Neta Vale
In about 1900 the Western Australian Government instituted a Land Boom. The gold industry showed to certain degree, signs of threatened decline. It was at this time that the Government offered an inducement to people to take up farming occupations by offering homestead blocks of land of 160 acres for one pound with certain conditions as to the amount of improvement to be made within a certain period of years. Advertisements setting out details were freely distributed on the Goldfields and many people left the fields to take up farming.
The Parker Families being among the many that took this option with John Jules taking the land that was to become Neta Vale. Neta Vale comes under the Wandering Roads Board and is on the South Wandering Road slightly south of the crossroads of the South Wandering Road and the York Williams Road. 6 1/2 miles (10kms) North on the York Williams Road is the town site of Taylors Well, and 3 miles South is Pumphreys Bridge. To the East 12 miles on the South Wandering road is the town of Pingelly, and 13 miles West is the town of Wandering, being the oldest settlement in the district. George Stedman Watts founded Wandering on March 5 1859.
Neta Vale homestead is on Avon lot 4541 consisting of 160 acres. A wedge shaped block, with a ten-acre block Avon lot 8961 taken out of the North East corner, for a camping ground with a well on the side of the road. The Biberkine Brook runs through the homestead block, close to the house. The brook flows into the Hotham River West of Pumphreys Bridge. Unfortunately in later years this brook/creek turned to salt.
John Jules Parker on leaving the goldfields around 1905 first owned the land Neta Vale was established on. It's believed he named this farm after his youngest Daughter Annie Juanita Parker. Then by Reginald Thomas Parker was the next owner and farmed it until the 1960s.
The house that John Jules built on his block was brought down form the goldfields. This was a weatherboard and iron building consisting of two bedrooms, a lounge room and kitchen, front and back verandahs. The front verandah was bullnosed, a Sleepout was included on the east side of this verandah in later years. The west wall made of local stone so it could house the chimneys needed for the kitchen cooking stove, and the open lounge fireplace. Bath time or bath night was in a large galvanised tub wiht the cleanest having the first bath and the dirtiest the last bath. A bathroom was also added later. A wash house or laundry if it could be called that was only a lean to on the east side of the house, with the laundry being done with wash board and large galvanised tub, or tubs and a kerosene tin balance on iron bars over a fire for boiling the clothes. The lavatory as the toilet was known as in those days was a stone building with a pan system with a small opening at the back to make the emptying of the pan easy, this building was out the back near the chook run. In later years a mud bat bathroom was added to the West End of the back verandah, and later again a plush toilet added to the other end of the back verandah.

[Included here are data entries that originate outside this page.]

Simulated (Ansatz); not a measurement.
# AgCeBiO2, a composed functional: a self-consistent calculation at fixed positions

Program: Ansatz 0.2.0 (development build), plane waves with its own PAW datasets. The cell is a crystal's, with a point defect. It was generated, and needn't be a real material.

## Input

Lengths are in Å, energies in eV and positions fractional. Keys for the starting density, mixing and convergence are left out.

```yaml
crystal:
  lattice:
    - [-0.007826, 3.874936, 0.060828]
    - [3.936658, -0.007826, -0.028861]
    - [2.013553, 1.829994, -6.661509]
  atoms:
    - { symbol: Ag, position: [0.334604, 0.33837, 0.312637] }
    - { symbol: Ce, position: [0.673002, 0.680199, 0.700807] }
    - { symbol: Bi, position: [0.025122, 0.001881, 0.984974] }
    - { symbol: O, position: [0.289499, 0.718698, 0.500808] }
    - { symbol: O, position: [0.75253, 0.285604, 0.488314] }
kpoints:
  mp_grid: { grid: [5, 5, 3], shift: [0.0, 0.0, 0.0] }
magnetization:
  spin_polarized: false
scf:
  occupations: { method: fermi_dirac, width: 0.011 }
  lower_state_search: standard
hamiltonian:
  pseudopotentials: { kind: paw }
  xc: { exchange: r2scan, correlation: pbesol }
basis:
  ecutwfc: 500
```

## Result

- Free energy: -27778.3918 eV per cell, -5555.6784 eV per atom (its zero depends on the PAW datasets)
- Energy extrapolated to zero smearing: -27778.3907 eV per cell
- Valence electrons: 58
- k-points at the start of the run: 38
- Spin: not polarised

The Neta Vale property had all the usual farm buildings of that era such as horse stables, cow shed, chaff house, feed shed and a machinery shed which was a long building with thatched roof for the first shearing shed was in this building with the new larger shearing she being added in later years. This farm was virgin land when taken up by the John Jules, and as the original 160 acres was not enough land to make a substantial living more land was added as time went by with the next generations Reg and Jack, also having to do their share of clearing to increase their land.
At some stage a Party line Telephone Exchange was included in the lounge room known as the Neta Vale Exchange, first run by Annie Parker then by Agnes Parker wife of Reginals, with a telephone box under the front verandah. When the Dattening Telephone Exchange closed down, the subscribers were then connected to the Neta Vale Exchange on the party line. Some of the early neighbours to this farm were the Darcy, Ward, McGinty, Hughes, Crommelin, Bostock, Watts and Ambrose Families.
This farm has now been broken up into hobby farms and sold.